June 1, 2016 by Open Doors in Asia

Recent raids on Christians’ homes and churches in Kazakhstan seem to signal a “backward step,” following the positive strides made by the Kazakhstan President in recent years, according to a religious freedom expert in the country. Kevin White, research fellow and country director at the Almaty-based Religious Freedom and Business Foundation, says long-standing President Nursultan Nazarbayev’s positive remarks about Protestant Christianity mean nothing if the country continues to pressure Christians. The latest developments are, he said, “a shameful repudiation of Kazakhstan’s progress, a very discouraging setback.”

On March 25, raids took place at five buildings belonging to Almaty’s New Life Pentecostal Church and the homes of six church leaders as believers gathered on Good Friday. Then, on Easter Monday, a raid was carried out on the church office, during which all workers were forced to leave the building, and police seized financial documents, 54 computers, and local currency amounting to around $280, according to Human Rights Organization Forum 18. Form 18 reported that the raids were been approved in January, so it was unclear why authorities had waited until Easter to carry them out. A criminal investigation of the church, which is accused of fraud, had begun almost a year earlier, but the church had not been informed and now denies any wrongdoing. The pastor, Maxim Maximov, has since been forced to flee the country with his wife Larisa.

An anonymous charity worker at Almaty said the pressure on Christians in Kazakhstan is increasing slowly and subtly. “It doesn’t feel like it’s ongoing,” he said. “It’s always here and there that something happens, but not all over and not all the time. I don’t know, maybe it’s to create fear. But it doesn’t seem like there’s always a big raid on every church. It’s been getting tighter since 2005, when they brought in the first law to tighten religious freedom. That was the beginning; the next law came in 2007and then in 2011 came the more significant law with a lot of restrictions and new registration required for all religious groups. It’s getting tighter and tighter, but slowly.” As for the New Life church, “everything goes on as it did before,” according to the aid worker. “The church is not closed; people are going on like nothing happened,” he said. “Of course it was a traumatic experience and some people are more afraid, but they are getting used to it, especially at this church, which already had a lot of problems because it’s really famous and they have a great impact. I think because they are so popular, they are probably a bigger target.”

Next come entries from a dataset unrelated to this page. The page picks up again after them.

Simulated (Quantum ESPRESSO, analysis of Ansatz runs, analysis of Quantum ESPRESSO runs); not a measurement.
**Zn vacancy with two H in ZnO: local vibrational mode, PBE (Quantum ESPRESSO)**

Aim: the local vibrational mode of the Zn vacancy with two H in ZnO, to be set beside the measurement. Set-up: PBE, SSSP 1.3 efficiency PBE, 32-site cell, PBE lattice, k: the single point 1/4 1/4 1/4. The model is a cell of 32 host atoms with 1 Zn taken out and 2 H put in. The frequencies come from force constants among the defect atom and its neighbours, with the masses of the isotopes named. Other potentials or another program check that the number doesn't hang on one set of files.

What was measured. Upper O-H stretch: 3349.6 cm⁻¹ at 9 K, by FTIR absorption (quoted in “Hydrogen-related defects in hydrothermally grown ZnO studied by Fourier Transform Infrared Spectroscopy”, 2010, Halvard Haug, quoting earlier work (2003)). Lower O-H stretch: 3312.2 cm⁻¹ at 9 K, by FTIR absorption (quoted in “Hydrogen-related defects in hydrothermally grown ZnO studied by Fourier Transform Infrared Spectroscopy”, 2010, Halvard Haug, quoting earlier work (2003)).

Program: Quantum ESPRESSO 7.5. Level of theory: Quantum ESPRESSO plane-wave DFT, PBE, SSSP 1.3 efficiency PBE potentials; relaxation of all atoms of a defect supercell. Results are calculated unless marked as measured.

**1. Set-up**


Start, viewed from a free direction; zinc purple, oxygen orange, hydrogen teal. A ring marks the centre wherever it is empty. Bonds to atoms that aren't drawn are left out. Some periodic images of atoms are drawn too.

After the raids at New Life church, around 25 Protestant pastors met to discuss how they might protect themselves, their congregations, and the Church in Kazakhstan in general. One of the pastors cautioned that “We have to be ready because the police could raid any of our churches at any time!” Kazakhstan is No. 42 on the 2016 Open Doors World Watch List, which ranks the 50 countries where it is most difficult to live as a Christian.

Father, we pray for Christians in Kazakhstan as they face new setbacks to religious freedom there. Protect them from new laws that add restrictions and from unfounded accusations. Thank You that church activity continues for now, but heal them from the trauma and fear that have resulted from the raids. Holy Spirit, teach them from Your Word what it means to live as pilgrims and sojourners on this earth. Give them a clear vision of the glory set before them and the task at hand of spreading the gospel of Christ to their nation, a nation in great need. In the name of Jesus, the light of truth and grace in this world of spiritual darkness. Amen.